SECOORA / skill_score

Prototypes for the SECOORA skill score
MIT License
7 stars 1 forks source link

Substitute `nearxy ` and `find_ij` for Scipy's KDTree. #8

Closed ocefpaf closed 10 years ago

ocefpaf commented 10 years ago

Substitute nearxy and find_ij for Scipy's KDTree and test if this approach is faster and more general to both structured and unstructured models.

https://github.com/ioos/secoora/blob/master/notebooks/inundation/inundation_secoora.ipynb#L1188

KDTree will allow to search all points of lon, lat that are near the observations. With the computed tree it is faster to find several points, but it can be slower to compute just one or a few.

ocefpaf commented 10 years ago

@rsignell-usgs:

I decided to create a few generic functions using Scipy's KDTree to find the nearest data to the stations position. The idea is to have something that is fast and easy to re-use. The tree helps with that. I have been testing this idea and trying to improve it. Here is a draft of what I have so far:

http://nbviewer.ipython.org/github/ioos/secoora/blob/master/notebooks/inundation/inundation_secoora.ipynb

The ultimate goal would be to have a get_model(at_station) function. It would take a station series and return a model series at the same place and time. This station series would carry time and space metadata with it.

Maybe I am investing too much time into this. But I think that we will be doing this a lot like in the glide-model comparison, so maybe it is worth it... What do you think?

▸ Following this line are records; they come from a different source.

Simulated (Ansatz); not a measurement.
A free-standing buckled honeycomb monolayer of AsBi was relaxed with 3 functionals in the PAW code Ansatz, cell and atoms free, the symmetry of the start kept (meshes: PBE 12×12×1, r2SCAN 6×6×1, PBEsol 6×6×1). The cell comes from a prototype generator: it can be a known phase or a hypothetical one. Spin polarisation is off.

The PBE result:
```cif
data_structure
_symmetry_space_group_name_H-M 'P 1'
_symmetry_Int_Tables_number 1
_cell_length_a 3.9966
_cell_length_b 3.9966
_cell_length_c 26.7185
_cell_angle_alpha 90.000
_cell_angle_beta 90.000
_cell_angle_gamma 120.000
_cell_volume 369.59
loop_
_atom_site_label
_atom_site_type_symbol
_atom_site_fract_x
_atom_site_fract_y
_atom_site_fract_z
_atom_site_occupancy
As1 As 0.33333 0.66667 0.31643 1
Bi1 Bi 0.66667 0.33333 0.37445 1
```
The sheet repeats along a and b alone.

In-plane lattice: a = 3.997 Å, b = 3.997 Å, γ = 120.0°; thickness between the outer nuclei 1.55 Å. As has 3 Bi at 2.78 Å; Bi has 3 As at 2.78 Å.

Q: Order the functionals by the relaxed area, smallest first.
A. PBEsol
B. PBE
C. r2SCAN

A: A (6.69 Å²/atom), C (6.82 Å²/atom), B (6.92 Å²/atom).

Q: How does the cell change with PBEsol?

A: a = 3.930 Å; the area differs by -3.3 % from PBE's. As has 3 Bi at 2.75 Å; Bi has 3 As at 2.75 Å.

rsignell-usgs commented 10 years ago

@kwilcox, didn't you implement something like this for your paegan work?

jcothran commented 10 years ago

For the python notebook example, cell 13 in, there might be a misspelling of 'NADV' for 'NAVD'

if row['datum'] == 'NADV':

ocefpaf commented 10 years ago

Yep. thanks @jcothran that will be fixed in the next push.

rsignell-usgs commented 10 years ago

@ocefpaf , when you say "This station series would carry time and space metadata with it." it starts to sound like a common data model object. And that makes me wonder if you could use an existing common data model object instead. I just had a gchat with @kwilcox and he said paegan is too immature to look at. Can you take a look at the Iris data model and see if it would work?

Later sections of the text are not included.